New York business owners are saving billions of dollars in taxes by using a state-approved system for sidestepping the $10,000 federal cap on state and local tax deductions.
Owners of closely held businesses paid the state $11 billion in pass-through entity taxes by the end of 2021, according to the state’s Department of Tax and Finance. Pass-through businesses usually don’t pay income taxes directly but pass income and deductions through to their owners’ individual returns.
By paying New York’s new pass-through entity tax, those business owners shifted their state income taxes from their individual tax returns—where the cap would pinch them—to their business filings, where the cap doesn’t affect them.
The total represents about one-sixth of New York’s projected personal income tax revenue for the fiscal year ending March 31. The result: If those business owners had an average federal tax rate of 32%, they would be saving more than $3 billion.
New York’s effort to help business owners dodge the cap marks the latest and most effective step by high-tax states to fight back against the $10,000 limit on deducting SALT, or state and local taxes, from federal income. Congress created the cap over Democratic objections in the 2017 tax law, and lawsuits and other workarounds have fallen short. Federal legislation to raise the cap is mired in intra-Democratic party fights in Washington.
In the meantime, some of New York’s largest law, financial and accounting firms routed their partners’ income through the state’s workaround, which took effect last year. Nearly 96,000 filers used the program, the tax department said.
“That’s a big number,” said James Wetzler, a former New York tax commissioner. The take-up is much greater than other workarounds, he said, including a program that lets employers pay federally deductible payroll taxes to help their employees have lower income taxes. That program had 328 users in 2021, according to the state. The Trump administration nixed another workaround that relied on people making charitable contributions in lieu of taxes.
Tax department spokesman James Gazzale declined to comment beyond providing the 2021 figures.
New York Assemblywoman Amy Paulin, a Democrat from Westchester County, sponsored legislation to create the workaround that was eventually adopted last year as part of the state budget. She said the extensive use of the pass-through program showed the inconsistency in the 2017 federal law.

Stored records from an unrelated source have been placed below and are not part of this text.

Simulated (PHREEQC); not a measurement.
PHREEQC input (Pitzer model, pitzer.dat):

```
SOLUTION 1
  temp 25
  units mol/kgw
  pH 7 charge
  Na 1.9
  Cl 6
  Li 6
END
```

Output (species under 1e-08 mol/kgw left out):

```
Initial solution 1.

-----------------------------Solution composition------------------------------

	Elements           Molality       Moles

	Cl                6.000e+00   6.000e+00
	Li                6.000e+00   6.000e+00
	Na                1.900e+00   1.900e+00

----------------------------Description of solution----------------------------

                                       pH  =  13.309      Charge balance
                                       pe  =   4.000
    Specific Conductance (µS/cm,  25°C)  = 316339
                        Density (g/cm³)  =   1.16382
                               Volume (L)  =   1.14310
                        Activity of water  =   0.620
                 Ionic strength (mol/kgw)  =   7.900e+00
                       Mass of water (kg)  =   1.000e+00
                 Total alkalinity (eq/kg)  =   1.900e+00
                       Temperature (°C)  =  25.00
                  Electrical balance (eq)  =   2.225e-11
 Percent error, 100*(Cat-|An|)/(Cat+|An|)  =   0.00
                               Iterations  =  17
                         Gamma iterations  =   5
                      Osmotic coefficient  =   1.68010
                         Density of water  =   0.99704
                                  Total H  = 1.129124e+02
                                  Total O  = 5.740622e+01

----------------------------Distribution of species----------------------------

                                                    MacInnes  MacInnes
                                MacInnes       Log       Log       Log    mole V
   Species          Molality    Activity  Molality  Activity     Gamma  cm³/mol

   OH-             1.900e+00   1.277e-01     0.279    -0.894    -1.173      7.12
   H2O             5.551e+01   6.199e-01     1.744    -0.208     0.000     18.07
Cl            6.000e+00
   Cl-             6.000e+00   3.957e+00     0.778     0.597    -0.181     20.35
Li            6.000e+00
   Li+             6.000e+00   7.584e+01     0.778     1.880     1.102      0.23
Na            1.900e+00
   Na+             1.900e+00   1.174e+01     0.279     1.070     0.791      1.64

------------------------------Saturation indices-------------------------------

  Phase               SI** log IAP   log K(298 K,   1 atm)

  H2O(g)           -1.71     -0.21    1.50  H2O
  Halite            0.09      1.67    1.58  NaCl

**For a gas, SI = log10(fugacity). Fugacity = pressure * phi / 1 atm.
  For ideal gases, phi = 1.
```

“You had to be a fool not to take advantage,” she said. “New York was harmed in the change to SALT and this was one way of remedying some of that harm. Otherwise, our high earners are going to flee.”
States such as Connecticut and Wisconsin enacted similar laws earlier. The move by New York, the home of many of the highest-income business owners, is particularly important.
Details vary by state, but here’s generally how the workarounds operate. States impose taxes—often optional—on pass-through entities such as partnerships and S corporations, a tax designation for certain closely held businesses. Those taxes are paid and get subtracted before income flows to business owners, effectively creating an unlimited deduction.
The laws use tax credits or other mechanisms to absolve owners of individual income-tax liabilities from business income. Thus, they satisfy state income-tax obligations without generating income-tax deductions subject to the federal cap.
State revenue is virtually unchanged, because the entity-level tax replaces personal income taxes at roughly similar rates. Business owners win because every $100,000 of newly deductible state taxes reduces federal taxes by as much as $37,000. The federal government loses money.
The workarounds put pass-through businesses on a more level footing with corporations, which fully deduct corporate income taxes.
New York has a top-heavy income-tax base where the highest-earning 2% of filers account for about half of revenue. A significant chunk now flows through this alternate path available to owners of pass-through businesses.
The state’s top income-tax rate rose to 10.9% for income over $25 million for tax year 2021.
New York is one of 22 states that have adopted similar systems to help pass-through business owners get around the $10,000 cap, according to the Main Street Employers coalition, a business group pushing the idea. Congress created the cap to generate money to pay for tax rate cuts. Republicans say the old unlimited deduction subsidized high-tax states, because federal taxpayers were picking up part of the cost of state tax increases.
Most states either have enacted a way for business owners to get around the $10,000 cap on the state and local tax deduction or don’t have an income tax.
Without broad individual income taxes
Without broad individual income taxes
Without broad individual income taxes
Democrats rode opposition to the cap to political gains in New York and New Jersey in 2018 but they haven’t been able to repeal or increase it yet. The House passed a bill last year that would raise the cap to $80,000, but it remains stalled in the Senate along with the rest of President Biden’s Build Back Better agenda.
New York and several other states also filed a federal lawsuit alleging that the cap is unconstitutional. That’s failed at the district and appeals court levels. Last week, the states asked the Supreme Court to hear the case.
This pass-through workaround to the cap, by contrast to other approaches, has been bipartisan and spread across Republican and Democratic states. The Treasury Department blessed it in 2020. The Biden administration, which has mostly left the issue to Congress, hasn’t shown any public interest in reversing that decision to strengthen enforcement of the limit.
“The cap is still, for the most part, doing its job. It’s just unfortunate that states are going to such lengths to try to protect their high earners from paying federal taxes,” said
Marc Goldwein,
senior vice president at the Committee for a Responsible Federal Budget in Washington. “It seems like win-win-win when you don’t account for the federal revenue part of it.”
Kathryn Wylde,
president and chief executive of the business group Partnership for New York City, said the program was highly effective for the state and called on New York City to make a similar allowance for its local income tax.
“These are accounting firms, legal firms, financial firms—and they’re many of the people who New York state is most at risk of losing based on the very high tax burden they have with very limited deductions,” she said.